Breakfast Topic: How do you like your fantasy?
For once, we aren’t talking the nebulous idea of the “class fantasy.” Instead, we’re going to talk about fantasy as a genre. Those who listen to our podcast — or read The Queue, or my Twitter, or pretty much anywhere I say things — know there are aspects of World of Warcraft‘s storytelling that don’t sit right with me. That isn’t to say I hate World of Warcraft‘s narrative. I don’t. The parts I don’t like are just parts.
Character death is one of those things that doesn’t sit right with me. Don’t get me wrong — it isn’t that I think characters should never die. I think it’s a narrative choice that shouldn’t be taken lightly. For me, when characters I know and love are being killed off left and right, my ability to care for the narrative dies with it. Perhaps it’s cynical, but I start to wonder if I should invest myself in this world or story at all if everything I enjoy about it is being eroded — and could be further eroded at any moment. When we’re warned Legion will shock us in regards to who lives and dies, that isn’t a statement which excites me. It fills me with dread. I don’t dread who I’ll lose. I begin to wonder if I should bother getting invested. I ran into this with A Song of Ice and Fire / Game of Thrones. So many characters have died over the course of that series, I realized there wasn’t anyone left I cared about. I didn’t care about what happened to their stupid kingdoms anymore. There was nobody I could cheer on to victory. That is, I suppose, the point of that series — but I realized it isn’t for me.
More than that, killing a character also kills possibilities. For me, characters drive a narrative more than anything else. I need characters to care about. I want to follow those characters’ journeys, see what they face, and what they become. If everyone becomes a corpse, why should I care at all? Sometimes, dying on a battlefield is the most fitting thing for a character — but sometimes it’s okay for them to decide to step back. Sometimes it’s okay for them to retire, or recuperate, or take some personal time. Characters can get overwhelmed. That’s part of their development and part of their journey. When a character is killed off, that’s it. That story is over. And often, especially in World of Warcraft, characters are brought back from the dead on a whim. Usually, it’s because those characters were killed off without much thought to begin with, and only later does Blizzard realize those characters hold more possibilities. Illidan is coming back. Clearly, Illidan still had a role to play in the Warcraft narrative. So why do it to begin with? Why kill Gul’dan, then explore a convoluted alternate universe to bring him back?

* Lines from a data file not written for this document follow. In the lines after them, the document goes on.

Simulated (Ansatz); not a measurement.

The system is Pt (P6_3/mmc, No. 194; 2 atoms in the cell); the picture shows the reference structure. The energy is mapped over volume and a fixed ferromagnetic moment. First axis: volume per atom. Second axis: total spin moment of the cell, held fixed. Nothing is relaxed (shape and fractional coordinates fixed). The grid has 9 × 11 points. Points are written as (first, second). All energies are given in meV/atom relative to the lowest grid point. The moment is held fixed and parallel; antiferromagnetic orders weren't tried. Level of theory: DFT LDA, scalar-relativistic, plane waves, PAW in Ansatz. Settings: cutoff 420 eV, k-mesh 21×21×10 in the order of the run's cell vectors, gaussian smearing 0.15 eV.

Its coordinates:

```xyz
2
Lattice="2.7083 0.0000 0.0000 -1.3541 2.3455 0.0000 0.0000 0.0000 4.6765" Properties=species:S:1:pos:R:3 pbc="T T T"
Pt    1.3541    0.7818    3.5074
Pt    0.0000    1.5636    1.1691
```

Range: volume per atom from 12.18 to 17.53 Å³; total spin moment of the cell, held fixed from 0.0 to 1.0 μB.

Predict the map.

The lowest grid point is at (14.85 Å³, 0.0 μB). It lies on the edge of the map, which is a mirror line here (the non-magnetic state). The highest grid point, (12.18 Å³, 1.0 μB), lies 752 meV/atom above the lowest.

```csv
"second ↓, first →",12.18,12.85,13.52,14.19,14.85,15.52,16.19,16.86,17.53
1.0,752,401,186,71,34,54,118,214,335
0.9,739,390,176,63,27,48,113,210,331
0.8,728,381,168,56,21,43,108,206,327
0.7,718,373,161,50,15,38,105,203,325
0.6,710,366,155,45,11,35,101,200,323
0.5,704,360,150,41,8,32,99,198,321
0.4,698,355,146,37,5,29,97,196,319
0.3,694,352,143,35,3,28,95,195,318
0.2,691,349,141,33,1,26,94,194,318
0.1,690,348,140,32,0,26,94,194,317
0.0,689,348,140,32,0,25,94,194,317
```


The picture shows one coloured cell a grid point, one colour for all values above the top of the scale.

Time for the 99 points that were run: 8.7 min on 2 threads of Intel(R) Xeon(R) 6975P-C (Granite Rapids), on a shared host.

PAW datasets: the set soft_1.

Death isn’t the only way to raise tension. In fact, I personally find it to be the least effective tool for that; death rarely makes me (again, personally) feel any tension. Kill enough characters, I start getting irritated with the authors rather than the story’s villains. The stories which are up my alley are the sort where I know the protagonists are in a pickle, but I don’t know how they’re going to get out of it. Life and death aren’t the only possible outcomes of success or failure. Often, all of those things that fall in between make a story which interests me more.
Humor is another tough one, because everyone has a different sense of humor. I love humor in stories — but not when it’s slapstick. Even when writing a dark and gritty story, humor is a powerful thing. Moments of levity make the moments of darkness more poignant. Stories, to me, should be something like a rollercoaster — particularly in fantasy. I want the smiles and the laughter the pull me up that hill. Then you can drop me down the other side. If it’s down, down, and down some more, I get sick of the fall before I hit the bottom. At the same time, slapstick doesn’t do anything for me. My least favorite quests in WoW are Gnome and Goblin quests. The absolute over-the-top gags pull me out of the story just as much as named characters being killed off at every turn. But can I fault Blizzard for that? No. Those quests simply aren’t for me. There are plenty of people who enjoy that sort of humor, and there are plenty of things I enjoy which others don’t.
Stories can be tense and terrifying without an endless parade of character death. Stories can have humor without being slapstick. My ideal fantasy falls between those places. Highs and lows. War and friendship. Even if I already know a hero isn’t going to die by the end of the story, I can still get invested in how he/she/they will deal with a problem.
How do you like your fantasy? Light-hearted sword and sorcery? Dark, gritty realism? Something in between? Do you like some sci-fi in your fantasy or are you a purist?